'Frasier' turns 25: Director reveals the challenges of making 'Cheers' spinoff, including firing Lisa Kudrow from pilot
When Frasier signed off in 2004, the NBC sitcom ended its 11-season run with the most Emmy Awards for a sitcom ever; indeed, the show’s 37 trophies is a record that stands today. But on the eve of the show’s premiere on Sept. 16, 1993, the Cheers spinoff was considered anything but a surefire hit.
Of all the characters to come by Sam Malone’s bar, Kelsey Grammer’s Dr. Frasier Crane was an anomaly. Hardly the typical blue-collar salt-of-the-earth type that made up most of the patronage, Frasier was a great fit with the regulars because of how much he stuck out. Pompous and insecure but ultimately kindhearted, the psychiatrist and former fiancé of Diane Chambers was a great peanut in the gallery.
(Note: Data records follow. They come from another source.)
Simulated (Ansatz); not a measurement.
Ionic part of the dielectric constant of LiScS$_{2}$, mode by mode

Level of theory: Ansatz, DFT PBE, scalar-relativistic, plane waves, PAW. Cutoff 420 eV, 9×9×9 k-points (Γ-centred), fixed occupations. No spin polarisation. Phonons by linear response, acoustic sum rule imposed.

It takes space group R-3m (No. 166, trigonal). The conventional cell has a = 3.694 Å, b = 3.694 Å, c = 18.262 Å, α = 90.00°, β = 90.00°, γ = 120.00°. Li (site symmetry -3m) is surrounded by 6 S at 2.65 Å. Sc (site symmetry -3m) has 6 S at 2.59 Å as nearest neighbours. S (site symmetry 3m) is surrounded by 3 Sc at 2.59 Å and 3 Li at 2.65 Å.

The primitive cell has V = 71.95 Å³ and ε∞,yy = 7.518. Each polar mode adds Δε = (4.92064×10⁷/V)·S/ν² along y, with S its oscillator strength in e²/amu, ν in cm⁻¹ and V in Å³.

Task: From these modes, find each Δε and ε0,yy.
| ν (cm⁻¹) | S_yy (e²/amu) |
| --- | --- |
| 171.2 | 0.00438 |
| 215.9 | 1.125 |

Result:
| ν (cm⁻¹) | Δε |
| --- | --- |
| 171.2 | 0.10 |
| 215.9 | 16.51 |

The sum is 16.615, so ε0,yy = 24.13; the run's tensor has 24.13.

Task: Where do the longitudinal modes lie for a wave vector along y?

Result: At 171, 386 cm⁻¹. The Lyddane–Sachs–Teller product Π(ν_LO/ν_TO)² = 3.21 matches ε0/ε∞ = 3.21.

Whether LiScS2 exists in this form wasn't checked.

The idea of making Crane the centerpiece of a new series had to be carefully considered, according to legendary television director James Burrows, in a conversation with Yahoo Entertainment. From 1980 to 2005, Burrows was nominated every year (minus 1997, the slacker) for an Emmy for helming many of American television’s most beloved comedies, including Taxi, Cheers, Friends, and Will & Grace. His direction for the pilot episode for Frasier earned him an Emmy in 1994.
Could Frasier Crane really be a leading man?
“The only concern everybody had — you’re taking a buffoonish character on Cheers and making him a leading man, and then hiring David Hyde Pierce to play the buffoonish character,” Burrows says of Frasier. “So there was some concern whether Kels [Kelsey Grammer] could go into that. But after the first show, you knew he could. You knew he could play that center. He had the emotional [through line]. Frasier in Cheers didn’t really have that much of an emotional line all the time. In [Frasier], he has an emotional line. And he’s the windows into the show … Kels was a skilled enough actor to make that happen.”
There was the real-world context that made Burrows nervous about Grammer’s ability to pull it off. In the summer before Frasier aired, the actor found himself in the tabloids once again after he filed for an annulment with his third wife, Leigh-Anne Csuhany. Grammer claimed Csuhany, who was 23 and pregnant with their child, had violently attacked him throughout their marriage. Prior to this, Grammer had been in headlines for his arrests involving drunken driving, cocaine possession, and probation violations.
According to Burrows, he never had any concerns that Grammer wouldn’t be fit for the job. “Kels had personal issues when he was on Cheers too, and he always performed, he always got there,” Burrows notes. “The shows were great, his performance was great. I never worried about that.”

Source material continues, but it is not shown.